One of the problems here is that a lot of the Millennial right wing audience here is flat fucking broke just like everyone else. They might look to this as a financial opportunity; however, most people in these income brackets have to liquidate soon after purchase to handle things like the rapid upswing of inflation. They are not going to be able to hold the crypto long enough to see it change. Further, they just don’t have a lot of money to invest, so their outcome is unlikely to be life changing. If you put 100 bucks in Bitcoin, and it goes up by 5x (astronomical but we are well on our way), you still just have 500 bucks. Marc doesn’t even know what $500 -is- anymore.

Venture capital is trying to convince people it can offer people a different financial story, the problem is that, it literally just can’t deliver on that. With the total lack of financial literacy, people are gonna be putting a couple hundred dollars or even a few thousand into crypto, might THINK that they are going to become rich overnight, not really understanding the underlying mechanisms. And maybe it is on that hope that venture capitalists must dance. 

Millennials are also becoming LESS conservative with time in a reversal of the unfortunate Boomer situation. The Boomers, who are somehow, NOT dead yet.

HOW 

H

O

W

Fucking Henry fucking Kissinger is still alive. AND FUNDING STARTUPS. 

 Gen-Z grew up on Tumbler and shit and now their brains are fried, they are all anarchists and shit, so there’s not gonna be a lot there to work with. Only 20% of Millennials go red. 

The way I would handle this is through subsidizing crypto investments, literally just giving away free cash and Bitcoin and seeding it in these communities. We’ve got about 70 million people in Millenial pop, and 20% of that is Republicans, let’s call it 14 million. You only need a small handful of that, the most extreme ones. 
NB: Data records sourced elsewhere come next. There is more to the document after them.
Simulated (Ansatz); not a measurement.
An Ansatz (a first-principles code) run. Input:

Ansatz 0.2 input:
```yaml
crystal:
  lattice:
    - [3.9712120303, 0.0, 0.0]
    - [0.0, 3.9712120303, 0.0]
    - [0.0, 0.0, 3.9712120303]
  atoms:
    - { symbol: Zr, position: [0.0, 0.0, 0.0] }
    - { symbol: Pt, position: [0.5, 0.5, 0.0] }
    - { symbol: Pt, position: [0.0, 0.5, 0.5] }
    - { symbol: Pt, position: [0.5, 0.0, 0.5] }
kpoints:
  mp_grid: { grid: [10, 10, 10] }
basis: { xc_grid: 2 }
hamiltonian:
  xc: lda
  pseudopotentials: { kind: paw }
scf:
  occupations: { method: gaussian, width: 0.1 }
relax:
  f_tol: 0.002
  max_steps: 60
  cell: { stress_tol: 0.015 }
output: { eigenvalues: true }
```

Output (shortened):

Let’s say there’s one extremist for every 100 people, which might be generous. Now we’re down to 140,000. That is more than enough to start a revolution with. For the low price of 4.2 billion, you can give each of them about 30k. And you give more to some of them and less to some of them depending on their social media prowess, etc., and obviously using Cambridge Analytica, Palantir, Facebook, our friends at the CIA, we should be able to do some really detailed analysis for how to properly seed the populist movement and who will be the most vulnerable. 

The good guinea pigs put that in the crypto bank and as you keep raising the crypto prices, that’s gonna pay off for them down the road, because they put enough in it to make something out of it (in their world). Fiddle with the numbers if you please. Maybe just see if the Saudis are willing to pick up the bill. If these people got $30,000 from you, they will probably be willing to die for you, speaking to the collapse of our country which VCs are prepared to take advantage of fully. 

Lots of things are becoming extremely cheap to VC at the same time things are becoming extremely expensive for everyone else.

DANGER ZONE.

At the end of the day, I feel like VC are going to actually have to present a financial package that works if they have any hope of getting this going. And the above should be illustration enough for you of how far their money can actually go when it is contextualized in the economic desperation of many Americans. AKA, very far. They can literally buy themselves a revolution, a social movement, a politician, and do, and have. They are already starting some new fascist outlets, which will offer fascist jobs, in a media landscape that has been decimated by capitalism, much of the media either owned by or funded by these same people that they have just recently shut down. This culture war is about to be blaring. The venture capitalists are truly entering the chat now. 

At the end of the day, they are just doing what every other disgusting capitalist scum is doing: funneling and manipulating of the various energies that have come out of the collapse of the country, in whatever direction will get them richer. They are banking on crypto being some kind of hope, but I think that’s pretty out of touch. Lots of people rightfully perceive tech is part of the problem, based on their own experiences with the technology they keep sending us, which sucks ass. 

People are upset and desperate about the state of things. As the economy worsens, people get more desperate. And tech is in the position of sitting right there and potentially being able to offer a stimulus check. But it won’t come organically through crypto. So if it comes at all, they’ll have to fake it just like all this other shit. 

Well, enough of that. We’ll continue to keep an eye on the development of venture capital and specifically in regard to how it is trying to start and fight culture wars, create new radicalized communities, and start actual “movements”, using the strategies of the many movements they have killed. 

All in all, I’m not convinced that they will be able to pull this off in a mainstream way. Decades of isolation in the tech sector means it’s hard for things to spill over. They are also billionaires in the position of trying to convince some extremely poor people that they are also victims of financial inequality. LMFAO. On the other hand, Marc Andreessen does not fuck up and he does not lose. And VCs are used to subsidizing their products for a time, for adoption, until they can put the screws to em.

Soon, we’ll talk about what this kind of social movement op looks like on a global scale, as America is far from the only target of their “grassroots” ambitions, and as they continue to invade countries that HAVE real movements in the global south.